New Town Manager Justine Jones has been on the jon since June 3. Debbie Herrera | Johnstonian News

From staff reports

KENLY — After meeting behind closed doors on Friday, the Kenly Town Council said nothing about the resignations of the town’s full-time police force, town clerk and utilities clerk.



“No action will be done tonight,” Mayor Tooie Hales said after he welcomed the public into the council’s meeting room.

But Hales also said the council would continue talking about the resignations. “We will be setting up another special meeting, and prior notice will be given,” the mayor said. “It will likely be on Wednesday or Thursday.”

Gibson

In a Facebook post on July 20, Kenly Police Chief Josh Gibson said he and his full-time officers had submitted their resignations. Also resigning, he said, were Town Clerk Sharon Evans and Utility Clerk Christy Thomas.

Gibson blamed Town Manager Justine Jones for the departures. “The new manager has created an environment (in which) I do not feel we can perform our duties and services to the community,” he said.

Reached by phone Thursday morning, Jones said she was “not a liberty to comment.”

“I’ve been directed to redirect any comments to our town attorney,” she said.

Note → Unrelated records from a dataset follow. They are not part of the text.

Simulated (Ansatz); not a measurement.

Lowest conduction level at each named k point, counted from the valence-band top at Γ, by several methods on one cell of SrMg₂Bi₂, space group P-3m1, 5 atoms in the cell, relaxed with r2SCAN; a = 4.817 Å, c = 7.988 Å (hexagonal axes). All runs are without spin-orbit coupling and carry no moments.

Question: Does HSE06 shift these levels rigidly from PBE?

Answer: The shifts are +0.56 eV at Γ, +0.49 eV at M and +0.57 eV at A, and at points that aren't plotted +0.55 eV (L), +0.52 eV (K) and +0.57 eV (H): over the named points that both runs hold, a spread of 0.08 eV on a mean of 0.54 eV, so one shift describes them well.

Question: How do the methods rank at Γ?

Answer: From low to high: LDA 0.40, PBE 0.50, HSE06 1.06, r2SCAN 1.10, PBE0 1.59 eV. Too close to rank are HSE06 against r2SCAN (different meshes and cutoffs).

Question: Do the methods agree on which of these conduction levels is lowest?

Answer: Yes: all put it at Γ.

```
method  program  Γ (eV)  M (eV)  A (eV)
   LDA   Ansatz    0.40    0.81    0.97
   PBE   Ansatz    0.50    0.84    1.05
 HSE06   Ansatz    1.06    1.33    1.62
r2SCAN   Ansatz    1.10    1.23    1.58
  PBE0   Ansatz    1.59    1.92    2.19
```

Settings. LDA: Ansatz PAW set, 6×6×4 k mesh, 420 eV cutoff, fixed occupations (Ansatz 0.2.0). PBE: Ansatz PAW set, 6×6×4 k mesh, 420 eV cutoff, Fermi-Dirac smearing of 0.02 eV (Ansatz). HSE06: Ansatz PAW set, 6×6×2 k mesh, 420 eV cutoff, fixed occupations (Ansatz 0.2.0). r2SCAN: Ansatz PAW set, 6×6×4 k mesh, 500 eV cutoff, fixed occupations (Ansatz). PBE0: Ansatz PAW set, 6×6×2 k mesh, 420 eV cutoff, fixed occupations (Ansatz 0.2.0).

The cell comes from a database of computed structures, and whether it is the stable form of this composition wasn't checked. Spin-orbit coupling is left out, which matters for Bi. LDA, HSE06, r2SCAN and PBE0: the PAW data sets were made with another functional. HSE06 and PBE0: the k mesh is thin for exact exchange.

Chip Hewett of Hewett Law Group in Selma is the town’s attorney. He did not return a phone call seeking comment.

The new manager

A unanimous choice of the Kenly Town Council, Jones began work on June 3. Before coming to Kenly, she had worked for local governments in Minnesota, Virginia and the Carolinas. Jones began her municipal career as executive assistant to the city manager in Norfolk, Virginia. She later served as a management and budget analyst and as a department director.

“I welcome the challenge of overseeing the town’s operations, and I am looking forward to working with the mayor, Town Council and the talented and committed staff of Kenly,” Jones said in a statement the town released shortly before she began work.

She called the town’s employees a “dedicated team that possesses an extensive understanding of Kenly’s services.”

“Together, we will continue providing excellent services to our community,” Jones said.

In his Facebook post, Gibson said he did not know his next step. “I am letting the Lord lead the way,” he said. “I have loved this community; it has become family and one of my greatest honors to serve. God bless you all in Kenly.”

Success, controversy

Gibson joined the Kenly Police Department as a rookie in 2001 and worked as a K-9 handler, sergeant, temporary lieutenant and interim chief before being named to the top job on a permanent basis in April 2007.

In his first decade leading Kenly’s law enforcement efforts, Gibson employed a zero-tolerance approach to drug offenses that he credited with achieving a nearly 800% reduction in crime. Kenly saw reportable crimes plunge from about 4,000 a year in 2004 and 2005 to just 470 in 2013, Gibson told The Wilson Times for a February 2014 story. 

Gibson and a female police officer sued Kenly mayoral candidate Terry Ray Baker in 2017, accusing him of libel and defamation of character over a campaign news release Baker wrote and posted to social media. The plaintiffs dismissed the lawsuit after Baker lost the election, with Baker later describing the court filing as a frivolous claim intended to sabotage his chances of becoming mayor. 

The State Bureau of Investigation examined personnel issues at the Kenly Police Department after Gibson and District Attorney Susan Doyle requested a state investigation in September 2019. 

Less than a month later, the town of Kenly fired a police lieutenant after an investigation into his conduct that officials described as separate from the SBI’s inquiry. 

Agents’ findings in the state investigation were never made public.